Often overlooked is France’s Louis XIV. The Sun King’s long reign (1643–1715) rarely gets the spotlight in modern foreign policy analyses. The ever-shiny Napoleonic adventure a century later absorbed all the light away from Louis’s wars. The Emperor has a gallery of legendary victories and world-shaking defeats to equally boast and lament; Louis has neither. The Corsican climbed from obscurity to the highest elevation, and his fall is the stuff of movies. Louis was at the top by birthright and remained there till death.
Yet, a twist sets Louis apart from Napoleon and every other aspiring hegemon in modern history, such as Wilhelm II, Hitler, or Hirohito. He passed peacefully in his bed with his kingdom, France, still in one piece and still a great power. Louis even left the country larger than he found it, something Napoleon or others cannot brag about. Louis’s fluctuat nec mergitur skirts the edge of boredom.

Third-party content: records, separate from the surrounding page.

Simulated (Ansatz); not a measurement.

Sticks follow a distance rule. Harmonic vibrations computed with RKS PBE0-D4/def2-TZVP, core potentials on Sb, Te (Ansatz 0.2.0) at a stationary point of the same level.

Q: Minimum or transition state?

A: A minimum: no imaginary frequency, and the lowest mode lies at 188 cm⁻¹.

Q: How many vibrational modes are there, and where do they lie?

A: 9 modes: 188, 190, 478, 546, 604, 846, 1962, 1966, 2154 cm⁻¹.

That is precisely why this ending alone warrants our attention.
I began researching Louis XIV almost accidentally a few years ago. But the more I investigated, the more convinced I became that the Ludovician era held some lessons for our own. Like Napoleon, Wilhelm II, Hitler, or the Cold War Soviet Union, Louis XIV sought continental hegemony. Nonetheless, unlike them, Louis emerged relatively unscathed. His secret? A remarkably forward-thinking approach to ending large wars.
Peace from a position of strength
In How Louis XIV Survived His Hegemonic Bid (Anthem Press, 2025), I argue that the Sun King’s survival was the fruit of his strategic moderation. Louis made significant wartime concessions, not out of desperation, but from a position of relative strength. He was willing to end wars before his enemies became irrevocably unified, undermining countervailing coalitions by offering just enough to peel off partners or soften opposition.
Other aspiring hegemons, the most typical perhaps being Hitler, tend to dig in, clinging to maximalist aims until the world aligns against them irreversibly. Louis chose differently. He recognized the value of calculated retreat. His mantra was straightforward: break the enemy coalitions before they break you. This coalition-breaking strategy, made possible by the man’s deep understanding of international politics, enabled him to survive.
Such behavior stands in stark contrast with more recent hegemonic bids. From Habsburg Spain to Imperial Germany, would-be hegemons often sacrifice moderation on the altar of hubris. The result has always led to disaster. Louis, by contrast, preserved his country and his military while still expanding its borders. His wars were massive, but none proved fatal.
Louis’s moderation is clearest across the major wars he fought: the Dutch War (1672–1678), the Nine Years’ War (1688–1697), and the War of the Spanish Succession (1701–1713). In each case, his forces were formidable, but his war aims were ultimately negotiable. At the end of each war, Louis returned large gains and conquests in exchange for acceptable peace terms. These decisions reflect a leader who accepted exiting with only partial victories and draws.
Why Louis matters now
The argument has implications far beyond the world of wigs and court intrigues. International relations, as a field, has long focused on the great power wars of the nineteenth and twentieth centuries, treating everything prior to the Victorian era as antiquated and unworthy of research hours. That is a mistake.
Louis XIV’s case questions international relations’ foundational assumptions about hegemonic wars and war termination. Can great powers exit major conflicts without annihilation? Can moderation achieve strategic goals? The answer, Louis suggests, is yes. While twentieth-century great power wars saw industrial slaughter and total war to the finish, Ludovician France charted a subtler course.
International relations theory, especially realism, assumes that great powers will inevitably provoke balancing coalitions. But Louis anticipated this and preempted it. His actions reveal a sophisticated grasp of balance-of-power dynamics and coalition psychology. This is quite different from Hitler or Wilhelm II, for instance, who thought they could bulldoze their way to hegemony.
Hence, the Sun King still has light to shed.
The United States today confronts the rise of China and Russia as the latest contenders for regional hegemony in the Indo-Pacific and Europe, respectively. The burden of breaking coalitions now falls on Beijing and Moscow, much as it once did on Louis XIV. Surrounded by hostile alliances, today’s two revisionist great powers must navigate the same dilemma Louis faced. If a general war breaks out, how can adversarial unity be fractured to end the conflict on favorable terms? The Sun King’s answer offers a potential solution for Vladimir Putin and Xi Jinping. Indeed, the former possesses some traits and foreign policy behaviors that resemble those of the French king. For these modern hegemonic challengers, Louis’s legacy may not show how to win outright, but it at least gives an example of how to escape total defeat.